It’s the end of reading week, I had three essays to write and I’m sitting here (evidently not writing an essay) with a few paragraphs of two essays written. Torn between procrastinating for the sake of it and genuinely disinterested, I realised the nerdy but brilliant reason I have been struggling; I am uninspired.
For any undergrads reading this, I do have the advantage of being a postgrad and therefore have three years of weekly essays to fall back on. After a year off, the adjustment to a big move to London and the freedom of a reading week (something I didn’t have at my previous university), the creative juices haven’t been forthcoming. Then I remembered – the biggest hindrance to a decent essay is the pressure to get the essay written. Here’s the trick:
Don’t write. Sit back. Think. Think some more. Then brainstorm something in a form which probably only makes sense to you (or maybe doesn’t even do that but you can find your great ideas in there somewhere).

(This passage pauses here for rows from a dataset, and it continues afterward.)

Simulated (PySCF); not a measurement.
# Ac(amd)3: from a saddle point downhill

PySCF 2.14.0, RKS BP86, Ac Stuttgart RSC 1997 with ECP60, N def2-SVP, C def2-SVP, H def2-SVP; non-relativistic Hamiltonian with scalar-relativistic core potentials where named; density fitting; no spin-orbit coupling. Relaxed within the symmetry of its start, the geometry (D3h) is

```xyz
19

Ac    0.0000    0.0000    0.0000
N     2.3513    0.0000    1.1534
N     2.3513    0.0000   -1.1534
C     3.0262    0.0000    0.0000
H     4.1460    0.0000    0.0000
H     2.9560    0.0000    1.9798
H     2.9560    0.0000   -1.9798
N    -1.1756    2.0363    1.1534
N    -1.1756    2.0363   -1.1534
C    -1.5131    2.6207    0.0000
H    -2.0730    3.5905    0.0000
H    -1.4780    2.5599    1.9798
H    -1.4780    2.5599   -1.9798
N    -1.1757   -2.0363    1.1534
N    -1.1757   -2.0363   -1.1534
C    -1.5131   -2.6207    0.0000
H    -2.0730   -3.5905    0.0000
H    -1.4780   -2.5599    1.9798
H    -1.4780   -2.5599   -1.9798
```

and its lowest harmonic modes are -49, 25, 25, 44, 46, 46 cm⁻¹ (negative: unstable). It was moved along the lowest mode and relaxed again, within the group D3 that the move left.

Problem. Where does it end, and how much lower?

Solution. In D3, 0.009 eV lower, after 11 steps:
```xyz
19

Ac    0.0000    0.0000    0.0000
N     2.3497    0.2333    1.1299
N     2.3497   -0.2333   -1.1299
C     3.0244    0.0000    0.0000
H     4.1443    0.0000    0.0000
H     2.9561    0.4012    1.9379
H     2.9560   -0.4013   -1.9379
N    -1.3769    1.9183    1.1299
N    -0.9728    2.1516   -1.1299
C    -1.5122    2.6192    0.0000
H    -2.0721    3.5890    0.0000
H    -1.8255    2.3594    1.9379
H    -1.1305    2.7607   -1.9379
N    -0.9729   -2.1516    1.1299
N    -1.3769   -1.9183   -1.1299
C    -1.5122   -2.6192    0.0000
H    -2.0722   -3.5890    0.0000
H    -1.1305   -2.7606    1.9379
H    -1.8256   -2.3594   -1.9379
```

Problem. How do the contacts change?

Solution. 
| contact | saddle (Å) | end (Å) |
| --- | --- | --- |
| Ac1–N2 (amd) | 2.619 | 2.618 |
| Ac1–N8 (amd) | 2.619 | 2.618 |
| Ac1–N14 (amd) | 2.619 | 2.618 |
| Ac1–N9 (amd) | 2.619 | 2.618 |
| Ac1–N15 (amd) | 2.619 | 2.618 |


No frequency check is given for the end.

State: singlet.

The reality is; you’re going to have to write this essay. It’s probably not your first and it definitely won’t be your last. Make it interesting. Do you think something radical? Unsure? Run with it (as long you can reasonably back it up). Critique that leading academic, crack out some Brexit/Trump references: they’re your ideas, make them work.
You don’t want to read something boring, your tutor certainly doesn’t. Whether this is a formative reading week essay or a more important one later on – enjoy the process. We may not get as excited as all these crazy academics we surround ourselves with at LSE, but we were selected for a reason and we chose our courses for a reason. We also chose social sciences, so unless you’re an economist explaining an equation – take advantage of the ‘flexibility’ aka ‘no one really has the right answer anyway’.